Today, tips are on the minds of Foster Kamer (writing for Gourmet Live) and Francis Lam (writing for Salon). Kamer trots out the familiar argument that tipping is “often a racist, superficial practice and yet, like capital punishment, gun ownership, and of course, the abolition of slavery, America is one of the last industrialized nations in the world still desperately holding on to it.” He thinks “tipping needs to die,” partly because it presumably takes no more skill to serve a $20 dish than a $100 dish (and yet a waiter gets tipped more on the $100 dish), because black cabbies were tipped less in a study (a practice that presumably carries over to the restaurant world), and because the “absurd sociological pressures” of tipping have gotten to a point where you tip 15 percent or above no matter how good or bad the service is. Plus, by Kamer’s estimate, it’s probably costing the government at least $1.6 billion in unreported income.
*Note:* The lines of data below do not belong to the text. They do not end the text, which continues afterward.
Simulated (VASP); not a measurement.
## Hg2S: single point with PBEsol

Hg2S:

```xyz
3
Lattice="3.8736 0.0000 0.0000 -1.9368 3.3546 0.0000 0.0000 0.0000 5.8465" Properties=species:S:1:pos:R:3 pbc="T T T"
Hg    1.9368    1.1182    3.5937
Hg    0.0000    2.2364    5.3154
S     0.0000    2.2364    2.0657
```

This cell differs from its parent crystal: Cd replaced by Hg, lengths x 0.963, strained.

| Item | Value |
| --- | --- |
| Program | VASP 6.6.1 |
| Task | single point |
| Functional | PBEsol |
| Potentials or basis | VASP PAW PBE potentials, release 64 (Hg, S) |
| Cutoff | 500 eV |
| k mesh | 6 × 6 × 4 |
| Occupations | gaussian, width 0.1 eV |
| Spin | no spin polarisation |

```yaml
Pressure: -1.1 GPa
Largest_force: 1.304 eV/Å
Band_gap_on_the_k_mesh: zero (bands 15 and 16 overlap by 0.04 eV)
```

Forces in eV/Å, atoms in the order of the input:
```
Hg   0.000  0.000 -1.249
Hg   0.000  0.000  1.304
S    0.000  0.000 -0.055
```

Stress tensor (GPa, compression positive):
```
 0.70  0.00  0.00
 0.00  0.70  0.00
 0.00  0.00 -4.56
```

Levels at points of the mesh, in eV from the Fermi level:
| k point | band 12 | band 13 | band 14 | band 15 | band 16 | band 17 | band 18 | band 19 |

Meanwhile, Francis Lam interviews Steve Dublanica, the Waiter Rant author who has published a new book about tipping, Thanks for the Tip. Dublanica says that when he was waiting, he was amazed to discover that “the quality of service has almost no effect on tipping,” and he cites a study that found that “the customer's perception of service affects the tip only 2 percent of the time.” Instead, diners tend to tip because they don’t want to feel guilty, or feel bad for the waiter, or they want to be remembered (Dublanica was particularly accommodating with a customer who gave him $200 Christmas bonuses). Or, let's remember, because Bob Marley is playing.
But here’s a question: Does anyone enjoy tipping? Sure, the practice doesn’t make much sense, but (just to play devil’s advocate here) isn’t there something vaguely satisfying about being generous to the person who serves your food?